Kameradschaft (1931)

Director: Georg Wilhelm Pabst

French and German, with English subtitles 

Five stars out of five 

http://www.imdb.com/title/tt0022017/ 

Events in Chile reminded me of a film I saw a while back about a mine cave-in and rescue in France, near the Franco-German border. Kameradschaft is set a few years after the end of WW1, which is referred to a few times and which establishes a context of bitter resentments – in some. The film is based on an actual incident that took place about ten years before WW1 began. 

Early on, before the cave-in, we see hostility between Germans and Frenchmen — kids bickering along the border (an unsubtle metaphor!); German workers turned away by French border guards; German men feeling insulted in a bistro inside France. The bistro incident is through miscommunication, not an intended insult. A French woman doesn’t want to dance anymore but the German thinks she doesn’t want to dance with a German. Message: people are basically decent; conflict breaks out through misunderstanding. 

When the disaster strikes, word seizes the French town and people stream to the mine to learn of the fate of loved ones — quite moving, actually. When word reaches the German miners, who have just ended their shift, the reaction is mixed. Some care not what happens to the French, but others say they are fellow miners and in need of help. The latter argument wins out and the men board trucks and race to the scene, speeding trough the border stations without stopping. 

We get interesting looks at the working conditions and lives of mine workers, German and French, and also the insides of mines and the equipment used. 

WW1 references: we see a sign about reparations in the German town; as the Germans debate whether or not to help, one man refers to the French occupation of the Saar; as the German rescuers approach, in gas masks and amid underground fires, a dazed French miner has a flashback to his war experiences in which the German assault troops wear gas masks and use flamethrowers. 

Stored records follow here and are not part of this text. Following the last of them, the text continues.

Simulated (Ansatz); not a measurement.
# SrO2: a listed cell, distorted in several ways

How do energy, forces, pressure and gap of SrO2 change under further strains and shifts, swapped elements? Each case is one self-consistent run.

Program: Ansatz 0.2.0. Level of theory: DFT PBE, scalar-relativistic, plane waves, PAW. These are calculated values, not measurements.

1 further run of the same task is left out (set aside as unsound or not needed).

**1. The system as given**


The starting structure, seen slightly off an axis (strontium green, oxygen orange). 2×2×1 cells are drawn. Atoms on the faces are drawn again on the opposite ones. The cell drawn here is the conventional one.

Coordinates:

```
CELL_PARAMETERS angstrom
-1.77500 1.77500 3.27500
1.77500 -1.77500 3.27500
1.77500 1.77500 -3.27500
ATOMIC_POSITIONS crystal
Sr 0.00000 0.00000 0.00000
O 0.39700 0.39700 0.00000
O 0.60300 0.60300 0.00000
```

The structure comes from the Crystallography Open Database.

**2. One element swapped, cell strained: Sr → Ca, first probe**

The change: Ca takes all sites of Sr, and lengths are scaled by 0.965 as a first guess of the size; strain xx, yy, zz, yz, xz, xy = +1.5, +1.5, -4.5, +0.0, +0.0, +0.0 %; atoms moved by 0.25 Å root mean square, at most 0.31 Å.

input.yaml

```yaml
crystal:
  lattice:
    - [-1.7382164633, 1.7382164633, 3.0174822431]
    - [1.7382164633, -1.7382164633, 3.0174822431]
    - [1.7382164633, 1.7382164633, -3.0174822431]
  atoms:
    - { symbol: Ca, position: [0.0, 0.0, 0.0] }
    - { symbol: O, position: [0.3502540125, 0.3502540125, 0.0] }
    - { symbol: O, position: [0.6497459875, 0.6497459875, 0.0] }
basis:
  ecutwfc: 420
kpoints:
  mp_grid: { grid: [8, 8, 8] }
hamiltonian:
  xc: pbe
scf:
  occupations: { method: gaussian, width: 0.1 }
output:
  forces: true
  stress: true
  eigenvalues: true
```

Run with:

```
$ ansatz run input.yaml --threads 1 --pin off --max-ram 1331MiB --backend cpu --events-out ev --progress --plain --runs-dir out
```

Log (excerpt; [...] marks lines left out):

There is an interwar socialist message in the film. Government officials, especially French ones, are seen as petty and lacking in the sense of brotherhood that the miners and their families have. However, the German and French mine owners cooperate amicably to help the miners — not quite in keeping with socialism. 

Toward the end, miners from both sides celebrate the rescue and proclaim their lasting friendship. One evokes the themes of the WW1 flashback by saying they have nothing to fear but gas and fire. But the ending scene is of French and German officials sealing a tunnel that was used by one group of German rescuers to reach French miners, eliciting the idea that understanding and cooperation are blocked by the state.